Another approach that could be useful is to take advantage of support for references to expression variables in the query, e.g. you could pass a variable of type Expression> to the Where clause and at a later point replace the value of the variable to the right predicate. If I remember correctly, LINQ to Entities supports using expression variables as predicate conditions over nested collections by applying the AsQueryable operator to the collection in the query. Otherwise you can take advantage of the support for AsExpandable in provided by the LINQ kit. You will find more information about this, as well as examples of using references to expression variables in the LINQ Kit home page: http://www.albahari.com/nutshell/linqkit.aspx.
The fourth and most complicated approach I would consider is to use my own visitor (e.g. derived from System.Linq.Expressions.ExpressionVisitor) to rewrite the LINQ expression tree (in this case to remove the condition from the predicate) before the query is executed. I don't have an expression visitor that does exactly that handy. Instead, I can provide a few pointers to articles that solve different parts of the problem:
This thread in StackOverflow describes how to use an expression visitor to do some query rewriting: Using a LINQ ExpressionVisitor to replace primitive parameters with property references in a lambda expression.
This great blog post by Alex James describes how to write an intercepting query provider that will call your expression rewriting visitor just be fore the query is executed: http://blogs.msdn.com/b/alexj/archive/2010/03/01/tip-55-how-to-extend-an-iqueryable-by-wrapping-it.aspx.
The following article describes a library that can be used to rewrite expressions based on rules: http://www.codeproject.com/Articles/24454/Modifying-LINQ-Expressions-with-Rewrite-Rules.
Hope this helps!
Why I am getting this error:
The method 'Single' is not supported by LINQ to Entities. Consider using the method 'First' instead.
public ActionResult Details(int id)
Line 27: {
var result = (from d in _db.MovieSet
Line 29: where d.Id == id
Line 30: select d).Single();
//
//
}
Code compiles safe, but only breaks if call is made to the respective section. I am new to LINQ, therefore do not know which methods are for LINQtoSQL or LINQtoEntities. This means more errors! We cannot remember all methods this way.
My question is, if there are limitations to the methods applicable to certain types / scenarios, why do they appear in Intellisense?
EDIT: Any work-around / technique helpful to have an idea if one is supported ?
Microsoft has a complete list of supported and unsupported methods in Linq to Entities. That's where to go to find out this information.
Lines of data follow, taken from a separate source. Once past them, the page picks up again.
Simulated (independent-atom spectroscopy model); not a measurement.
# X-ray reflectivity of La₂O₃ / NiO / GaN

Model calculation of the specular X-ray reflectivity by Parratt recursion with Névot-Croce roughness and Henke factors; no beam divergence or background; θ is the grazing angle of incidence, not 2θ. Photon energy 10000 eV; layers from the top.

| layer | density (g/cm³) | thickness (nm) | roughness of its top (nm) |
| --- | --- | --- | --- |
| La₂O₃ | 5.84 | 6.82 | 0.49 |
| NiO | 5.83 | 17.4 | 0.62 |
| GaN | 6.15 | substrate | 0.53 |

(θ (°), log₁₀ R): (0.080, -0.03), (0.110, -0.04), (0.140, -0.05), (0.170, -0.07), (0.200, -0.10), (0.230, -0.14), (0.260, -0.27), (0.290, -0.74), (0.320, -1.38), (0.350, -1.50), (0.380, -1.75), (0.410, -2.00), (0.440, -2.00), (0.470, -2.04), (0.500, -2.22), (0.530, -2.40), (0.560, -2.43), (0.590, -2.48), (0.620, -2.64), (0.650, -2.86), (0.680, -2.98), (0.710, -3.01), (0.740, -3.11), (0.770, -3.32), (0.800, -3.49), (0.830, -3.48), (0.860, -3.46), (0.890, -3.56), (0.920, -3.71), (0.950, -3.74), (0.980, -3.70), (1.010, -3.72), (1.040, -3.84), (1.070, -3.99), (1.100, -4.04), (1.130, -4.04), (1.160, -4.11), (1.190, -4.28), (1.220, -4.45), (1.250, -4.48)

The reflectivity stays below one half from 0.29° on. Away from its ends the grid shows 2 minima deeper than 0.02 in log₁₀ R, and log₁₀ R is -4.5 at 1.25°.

You'll notice that the Single and SingleOrDefault methods are in fact listed as "not supported" in the section on Paging Methods.
As Jared pointed out, the compiler does not know at compile time which provider you are using, so it has no way to enforce compile-time safety of extension methods that the provider may or may not implement. You'll have to rely on the documentation instead.
In the case of LINQtoSQL / Entities, the queries are all broken down into expression trees which are then passed to the provider APIs. The providers cannot provide compile time information about the trees they do or do not support because there is no syntactic difference. The only choice is for them to provide runtime data.
For example once in expression tree form, both the Single and First appear as a MethodCallExpression instance.
Unfortunately, it's yet another indication of both the relative immaturity of EF and the Object Relational Impedance Mismatch.
Documentation is your friend if you choose to go this route.
Forgive me if this has been asked before; I did a search but couldn't find anything that specifically answered this question, but I'd be happy to be referred.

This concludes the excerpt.